On January 24, 2017, the EEOC affirmed the State Department’s determination that no discrimination occurred.

Excerpt via eeoc.gov (PDF):

The Karachi Consul General stated that the curtailment was justified because Complainant was repeatedly insubordinate with his supervisors and he refused to accept feedback and/or guidance. The Consul General noted that making fun of a Foreign Service National was among the inappropriate actions taken by Complainant. The Consul General characterized Complainant as a very disturbing presence in the office. The Embassy Islamabad Consul General stated that he decided to request Complainant’s involuntary curtailment and that he sought concurrence of the Deputy Chief of Mission and the Ambassador. The Islamabad Consul General noted that Complainant refused to seek voluntary curtailment and took no responsibility for his actions. According to the Islamabad Consul General, Complainant’s repeated insubordination and aggressive behavior toward the consular managers affected their ability to manage and their emotional stability. The Ambassador’s cable to Washington requesting the involuntary curtailment stated that during and after each counseling session Complainant threatened he would file a grievance or a lawsuit against his supervisors.
[…]
With respect to his Employee Evaluation Report (EER), Complainant argued that it should have reflected an excellent job performance. The Supervisor, as Complainant’s rating officer, stated that she did not have a problem with Complainant’s substantive work performance. The Supervisor commended Complainant’s intellectual skills and work ethic. However, the Supervisor remarked that the conduct issues were significant and she could not recommend that Complainant be tenured based on his conduct while she supervised him. The Supervisor noted that Complainant informed her that he would not change his behavior.

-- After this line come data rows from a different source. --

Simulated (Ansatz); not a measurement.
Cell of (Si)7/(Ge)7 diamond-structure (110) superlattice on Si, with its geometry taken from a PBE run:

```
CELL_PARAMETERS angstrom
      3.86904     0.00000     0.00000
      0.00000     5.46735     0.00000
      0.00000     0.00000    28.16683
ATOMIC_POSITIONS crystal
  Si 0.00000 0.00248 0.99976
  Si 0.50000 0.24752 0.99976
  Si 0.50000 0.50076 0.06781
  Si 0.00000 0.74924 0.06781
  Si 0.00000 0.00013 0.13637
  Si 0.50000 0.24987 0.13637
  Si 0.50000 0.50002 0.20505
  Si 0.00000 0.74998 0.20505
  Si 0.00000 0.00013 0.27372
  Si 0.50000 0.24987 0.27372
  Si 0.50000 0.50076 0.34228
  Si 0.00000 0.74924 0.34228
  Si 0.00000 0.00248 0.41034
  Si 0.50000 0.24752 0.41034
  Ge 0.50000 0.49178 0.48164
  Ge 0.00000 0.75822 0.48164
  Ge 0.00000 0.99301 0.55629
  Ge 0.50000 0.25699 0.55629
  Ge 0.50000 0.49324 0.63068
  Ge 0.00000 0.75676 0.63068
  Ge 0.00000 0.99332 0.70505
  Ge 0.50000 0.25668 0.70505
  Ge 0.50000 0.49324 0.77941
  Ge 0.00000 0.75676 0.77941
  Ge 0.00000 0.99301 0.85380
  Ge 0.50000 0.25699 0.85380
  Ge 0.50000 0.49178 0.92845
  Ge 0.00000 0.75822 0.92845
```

Complainant maintained that his interpersonal skills were exceptional as reflected in his reviews from his prior posts. The Supervisor, however, asserted that Complainant did not display an ability to work in a team-oriented, collaborative approach with his colleagues. The Supervisor noted that Complainant continuously made disparaging comments about one of his colleagues and suggested on several occasions that this coworker be fired. The Karachi Consul General, as Complainant’s review officer, commented that while Complainant is a very intelligent and articulate officer, his inability to compromise and accept supervisory guidance make it unlikely he could succeed in the Foreign Service over the duration of a normal career. The Karachi Consul General explained that Karachi is a post where there are ongoing threats and they work in a constant state of crisis. The Karachi Consul General asserted that teamwork, sensitivity, and flexibility are critical to maintaining morale and assisting others in dealing with the stress.
[….]
The Agency determined that Complainant failed to establish pretext with respect to both the Letter of Admonishment and the involuntary curtailment. The Agency noted that Complainant stated in his affidavit that he did not believe his race and age were factors in the Letter of Admonishment. With respect to Complainant’s claim of age discrimination as to the involuntary curtailment, the Agency rejected that argument noting that three of the four management officials named in the complaint are substantially older than Complainant. As to Complainant’s claim of reprisal, the Agency discerned no persuasive argument from Complainant to challenge its reasons for the issuance of the Letter of Admonishment and the involuntary curtailment. In terms of the Employee Evaluation Report, the Agency stated that it sees no reason to disbelieve the consistent criticism by three officers in the chain of command regarding Complainant’s interpersonal skills.
[…]
Complainant stated that the Karachi Consul General referred to him as Señor. Complainant explained that this reference could be perceived as demeaning his standing in the community and stated that after some time he objected to the term. With regard to the Consul, Complainant claimed that he sought to elicit much information from him that was not directed toward a professional goal. Complainant maintained that the Consul was intimidated and threatened by his experience and made him feel uncomfortable by frequently asking him why he was in Karachi. According to the Supervisor, when she asked Complainant for examples of harassment by the Consul, Complainant stated that the Consul watched him too much and asked him why he joined the Foreign Service. The Karachi Consul General denied that Complainant raised a hostile work environment with him but acknowledged that Complainant was unhappy with Consular Section operations. The Karachi Consul General stated that he urged Complainant to make efforts to get along with management but that Complainant responded he had the ability to operate the Section more effectively than management. The Embassy Islamabad Consul General stated that he believed Complainant created a hostile work environment for his bosses and was not himself suffering from a hostile work environment.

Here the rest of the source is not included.